Batch jobs are like unsung heroes. They run in middle of the night when no one (almost no one except that one support guy) is watching them. They take all the load (system resources) and do all hard work but people remember them only when they fail (oooops too cheesy..lets come to the point).While writing any batch job there are certain aspects that any system analyst need to take care of. Following are few aspects that I found quite important. Note that this in addition to have proper document about the job written.
- Transactions: First and foremost always plan your transactions properly. When you are loading records in million you need to make a choice do you want to commit for every record or you want to insert all records and single commit. If you are using hibernate then set its property for batch operations correctly. If it is JDBC use addBatch and executeBatch properly.
- Logging: Logging is always required. Ensure that all important steps are generating enough information in the log file. Ensure that proper logging level (trace, debug, info, warn or error) is used while logging the information. If there are Exception condition ensure that the message logged provides sufficient information instead of generic information like "Error occurred while getting data from server."
- Log file for each run: Ensured that the job creates a separate log file for each run. In a way this help to compare the logs generated and at a quick glance any abnormalities can be noticed.
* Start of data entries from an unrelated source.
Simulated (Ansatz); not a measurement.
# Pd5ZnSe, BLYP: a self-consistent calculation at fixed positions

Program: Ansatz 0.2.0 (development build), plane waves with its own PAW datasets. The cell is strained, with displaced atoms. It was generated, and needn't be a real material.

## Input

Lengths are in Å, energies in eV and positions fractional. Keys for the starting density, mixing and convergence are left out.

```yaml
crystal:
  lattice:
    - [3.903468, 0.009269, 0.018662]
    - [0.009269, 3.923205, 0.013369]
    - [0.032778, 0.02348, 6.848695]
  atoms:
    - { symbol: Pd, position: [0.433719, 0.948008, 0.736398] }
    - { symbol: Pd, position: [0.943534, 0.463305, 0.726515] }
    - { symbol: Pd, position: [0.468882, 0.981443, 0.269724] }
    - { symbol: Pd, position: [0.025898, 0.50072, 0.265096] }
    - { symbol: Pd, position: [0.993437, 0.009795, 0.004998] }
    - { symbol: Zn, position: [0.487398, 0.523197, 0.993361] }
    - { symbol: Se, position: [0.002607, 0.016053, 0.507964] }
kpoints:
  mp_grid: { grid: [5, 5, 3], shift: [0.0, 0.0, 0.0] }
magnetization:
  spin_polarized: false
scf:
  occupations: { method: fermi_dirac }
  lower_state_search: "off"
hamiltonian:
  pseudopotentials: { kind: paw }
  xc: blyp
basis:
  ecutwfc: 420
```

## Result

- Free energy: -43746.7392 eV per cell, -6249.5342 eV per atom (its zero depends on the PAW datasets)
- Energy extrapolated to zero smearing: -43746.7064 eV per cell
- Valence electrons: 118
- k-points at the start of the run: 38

- Externalising configurations: Changes are bound to happen so try to externalise anything that can vary over the period of time e.g. IP Address/Hostname/ID/password of database connection, URL to be hit for retrieving some information etc. Since jobs written once runs for years last thing one would expect to recompile the code just to change configuration.
- Multiple entry points for the job: If your code contains some information that may needs to be regenerated or certain piece of code needs to be run stand alone then ensure that existing code has some entry point for this and this entry point is documented properly for an example Main Job, Part of the job to generate encrypted password and part of the job just to check if all configurations are correct or not.
- Flexibility to rerun the job: There are chances that when the job is running there will be some exceptional conditions and certain part of the job is not executed e.g. data is loaded from legacy system in rational DB but reports that needs to be generated from DB are not generates since file system ran out of space. In similar scenario you do not want to run the entire job again and you may want to run only a part of the job. But at the same time as an architect you may also want to consider a case where some tables are loaded partially and remaining data was not loaded so how best the business case will be? Do you want to delete all data that was loaded in failed job or you want to start from last point of failure? This is one of the most important aspect for any batch job.
- Flexibility to run the job for particular period: There will be a time in a life time of a batch job when job did not run for certain period of time (say it failed for couple of days and no one was able to fix) and hence there will be a loss of data for this period. Considering this scenario always ensure that your job has flexibility to run for specific start date to end date. No would like to run a job for a particular date for number of times.
- Housekeeping of log files and Data: If your job is generating logs for each run half battle is won but when your job is running for months and years it keep creating logs and it will keep eating space on your NAS or on your servers. You need to clean it. So ensure that you have proper mechanism to archive your logs. At least move them in a zip file every month end job. Same holds true for data loaded in tables (or tables generated in DB). Once you don't need them move them or archive them.
- Status update of the job: In most of the cases there will be a job depending on status returned of the other job. If not when you are designing your system but highly possible some time at later stage of the project this needs to be done so always ensure that your job returns (notifies) the status of the job run. Few options are generating zero byte success or failure file, sending MQ message, updating some flag in DB and so on.
- Flag when it fail
- Where the Data comes from and where it goes: Person who is designing this job need to understand end to end flow e.g. Who is providing this data? In what all formats? What will happen if data sent once is lost, can we get the same message/file again? If so, how? Who consumes data this job has loaded? What is sanity check at downstream for data this job has stored?